June 18, 2008 / 3:54 PM / 9 years ago

Canadian manufacturers urged to look beyond NAFTA

3 Min Read

OTTAWA (Reuters) - Most Canadian manufacturers believe NAFTA has helped their businesses grow, but a survey released on Wednesday also shows they now need to seek new markets outside the continent to stay competitive.

A Deloitte survey of executives in the manufacturing sector in Canada, the United States and Mexico showed that a majority of Canadian respondents credited the North American Free Trade Agreement with helping them access new markets and expand production.

Canada-U.S. trade has doubled in the past 15 years. Over half the goods produced in Canadian factories are sold to the United States or through it to other countries. Many manufacturers sell over 80 percent of their total production to the U.S. market, statistics show.

But that close relationship comes with problems too, especially now that U.S. demand is drying up, as the economy shows, and the Canadian dollar has risen against the U.S. dollar.

"Canadian companies are also being challenged by the downturn in very, very important markets for them in the United States," Jayson Myers, president of Canadian Manufacturers and Exporters, said on Wednesday following the survey's release.

Job layoffs and plant closures, especially in the automotive industry, contributed to an economic contraction in Canada in the first quarter and have put pressure on the federal government to come to the sector's aid.

Paradoxically, the experience that Canadian companies had with NAFTA to expand their production, sales and distribution across the three member countries could also help them break free of the limitations of NAFTA, Myers said.

"We're seeing today companies diversify markets around the world, again thanks to the platform that has been provided by NAFTA."

Only 24 percent of the Canadian companies surveyed plan to expand production in their home country. "They are now seeing the industry evolve into a new model -- one which does not necessarily include actual production facilities located within our borders," Deloitte said in a statement.
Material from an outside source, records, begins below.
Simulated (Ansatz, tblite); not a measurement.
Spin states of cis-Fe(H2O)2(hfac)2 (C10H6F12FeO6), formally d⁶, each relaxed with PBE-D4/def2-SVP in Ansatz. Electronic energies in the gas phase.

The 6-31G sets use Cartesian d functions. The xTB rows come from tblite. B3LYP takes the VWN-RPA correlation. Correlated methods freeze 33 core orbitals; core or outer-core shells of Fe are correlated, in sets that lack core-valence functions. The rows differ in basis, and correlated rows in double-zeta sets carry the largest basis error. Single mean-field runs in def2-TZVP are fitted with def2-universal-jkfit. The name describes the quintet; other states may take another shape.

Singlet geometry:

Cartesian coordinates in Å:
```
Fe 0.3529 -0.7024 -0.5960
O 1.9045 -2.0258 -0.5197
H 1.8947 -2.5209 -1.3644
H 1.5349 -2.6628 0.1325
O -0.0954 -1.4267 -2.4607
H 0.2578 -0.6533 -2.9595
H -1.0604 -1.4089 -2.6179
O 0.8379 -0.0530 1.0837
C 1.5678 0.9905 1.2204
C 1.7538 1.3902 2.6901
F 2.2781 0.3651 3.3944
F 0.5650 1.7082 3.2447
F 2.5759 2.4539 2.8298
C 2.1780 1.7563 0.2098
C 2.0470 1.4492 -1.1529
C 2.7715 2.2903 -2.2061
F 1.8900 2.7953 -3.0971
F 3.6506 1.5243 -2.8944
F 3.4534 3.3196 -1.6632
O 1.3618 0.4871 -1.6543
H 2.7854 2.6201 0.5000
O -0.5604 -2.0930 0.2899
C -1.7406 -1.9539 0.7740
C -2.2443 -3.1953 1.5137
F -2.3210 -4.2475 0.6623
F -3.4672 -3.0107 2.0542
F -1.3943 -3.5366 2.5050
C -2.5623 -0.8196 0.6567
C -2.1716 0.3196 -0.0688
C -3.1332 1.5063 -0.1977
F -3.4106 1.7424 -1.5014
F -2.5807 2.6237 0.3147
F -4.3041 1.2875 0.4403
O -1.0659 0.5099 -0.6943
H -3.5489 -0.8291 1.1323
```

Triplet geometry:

In addition to relocating plants abroad, Canadians need to put more resources into research and development, innovation and engineering to carve out a specialized niche within a global industry, argues Myers.

"What it has taken to compete in the North American market place is not sufficient to compete in a global market place," he said.

"We have to look at how we can continue to maintain our competitiveness within North America, but the name of the game today is global competitiveness."